BEETHOVEN Op 18 1-6 and new string quartets
by Alvarez, Beamish, Firsova,
Jegede, Smirnov and
Tanaka.
Brodsky
Quartet
Vanguard Classics 99212.
73'52", 70'13" & 76'51".
One of my criteria for a new CD is that it should be unique. This set satisfies
that wish easily. The Brodsky Quartet set up a project An Homage
to Beethoven to mark the Millennium and the bicentenary of Beethoven's
groundbreaking early, yet mature string quartets. They commissioned quartets
to reflect upon each of the Op 18s from composers of very different affiliations,
and the results were premiered at Cabot Hall on the Isle of Dogs
(see S&H review,
March 1999).
The Mexican Javier Alvarez came up with a playful, very rhythmic piece,
Metro Nativitas, with short motifs in recurring shapes, named after
a Mexico City metro station, and reminders of the salsa. Tunde
Jegede sought the inspiration for his String Quartet no.2 in
Beethoven's No.2 and reggae. His idiom has minimalism affinities. The Brodskys
expected an avant-garde response to 18/3 from Karen Tanaka, but she
surprised them by keeping closest of all the composers to Beethoven's own
world in her tonal At the grave of Beethoven. She interprets its first
bars to reflect today's tensions and her second movement is a chain of
modulations, influenced by the Kosovo horrors and seeking consolation and
hope for serenity and peace. Sally Beamish came back from California
to this commission, with new 20th. C. American music
in her head, reflected in a new, lighthearted direction in her musical language.

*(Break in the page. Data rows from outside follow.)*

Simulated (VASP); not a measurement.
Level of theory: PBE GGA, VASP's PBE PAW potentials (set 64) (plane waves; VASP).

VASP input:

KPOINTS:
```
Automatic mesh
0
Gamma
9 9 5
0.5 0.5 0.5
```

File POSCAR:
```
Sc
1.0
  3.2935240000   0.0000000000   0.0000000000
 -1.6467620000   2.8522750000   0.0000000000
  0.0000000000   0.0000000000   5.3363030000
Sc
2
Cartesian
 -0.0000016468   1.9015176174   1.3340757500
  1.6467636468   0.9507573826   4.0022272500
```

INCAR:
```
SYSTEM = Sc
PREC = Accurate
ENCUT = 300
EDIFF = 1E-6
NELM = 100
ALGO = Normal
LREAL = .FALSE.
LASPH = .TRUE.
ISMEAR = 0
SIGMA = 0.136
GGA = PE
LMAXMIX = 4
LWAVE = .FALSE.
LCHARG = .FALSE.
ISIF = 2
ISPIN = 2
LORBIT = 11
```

For myself, the most satisfying reflections on Op. 18 were by the Russian
husband and wife expatriates, Dimitri Smirnov and Elena Firsova,
who came up with very different solutions. Smirnov has an Invitation
to the Dance, bringing quotations from numerous other composers to the
party. Firsova in her 10th String Quartet responds to the sadness
of the melancholy beginning of the finale of Op. 18/6.
For CD collectors of novelties, the whole of this enterprise is more than
the sum of the parts. All the new pieces are worth hearing, so long as you
don't expect six masterpieces. It is refreshing to have the Beethoven sequence
varied by the interposition of these modern reflections and the web of
interactions may be thought akin to those of linkages on the Web. The Beethoven
quartets are well played, and were recorded at The Warehouse in London, a
new home for contemporary music (see
S&H's
reviews
Sept/December 1999 of last autumn's series of concerts). For
a straight alternative set of Beethoven's Op. 18 on their own, amongst the
numerous versions available, I have found the Vanbrugh Quartet's recording
very satisfactory [Intim musik IM043-4].